Author: frederic - page 170

Visiting a scrapyard

12th October 2006 – It looked a nice day but being on my own, I couldn’t do much. I put away my stuff that I loaded yesterday evening. In the morning, I visited Andy’s ship. On my barge, I did some small inside repairs, such a fixing a heater, repairing the compass support and some more.

In the afternoon, I went to the scrapyard in Vlissingen. It’s sad to see so many ships being scrapped, some very nice barges that could have got another future then being cut up. I bought a blue board for my boat. I took it from the Laverna.

The Laverna was a sleepschip built in 1928 by Groot & van Vliet from Sikkeveer. She was 66,97 meters long and 8,119 meters width. The Laverna was motorized in 1955.

Watergeus – Paint and recovery jobs

7th October 2006 – Inside painting is not exactly my strongest point, so my mother painted the back accommodation, while my father tried to clean and recover as many wood as he could from last week’s demolishing work. Where was I? Working at somebody else boat. My girlfriend, who owns a spits, is going to the same yard I went too.

Watergeus – Hatches have arrived

4th October 2006 – My hatches have arrived. I bought a set of aluminum hatches, an original Friese Luikenkap. It took some time before I got them, but they look nice. Why choosing for such a model? All Luxe Motors did have a Friese Luikenkap; in the old days in wood, later in aluminum or steel.

Watergeus – Removing some more wood

24th September 2006 – After two days of hard work, we found it was time for some fun, some amusement, so we decided to break down some more of the wooden construction.

The next phase will be the construction of a new entrance, but in the same style of the boat. Therefore, we lowered the metal plates in the hold of the ship. This part will be fabricated in the hull and later put in position by the crane.

Watergeus – Deck built

23th September 2006 – The deck was placed on the boat, from the hatches to the compartment. A very precisely job, since the plates had to be placed as close as possible to each other. The bigger the gap between them, the bigger the risk that water will stay where the weld is.

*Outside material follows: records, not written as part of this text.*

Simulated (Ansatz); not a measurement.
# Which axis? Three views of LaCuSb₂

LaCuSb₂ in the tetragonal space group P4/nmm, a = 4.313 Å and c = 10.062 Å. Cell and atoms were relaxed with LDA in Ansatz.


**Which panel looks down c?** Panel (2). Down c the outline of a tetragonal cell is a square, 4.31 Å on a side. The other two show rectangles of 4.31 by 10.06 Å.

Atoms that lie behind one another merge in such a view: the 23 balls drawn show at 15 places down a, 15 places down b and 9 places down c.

Watergeus – Working on the bulkhead II

22th September 2006 – When I arrived, the plate at starboard side was also put into position. The plates to the sides of the ship are the hardest. You have to take care of many aspects. The sides are not straight, the ribs are constructed with multiple plates. Some of these ribs have been damaged during her commercial career. The gangway goes slightly lower at the end. Some parts of the plate had to be burned away, what causes the plate to change shape of the heat.

 

That evening the third and fourth plate were placed. A small stroke was cut of a new plate, so the final gap was filled.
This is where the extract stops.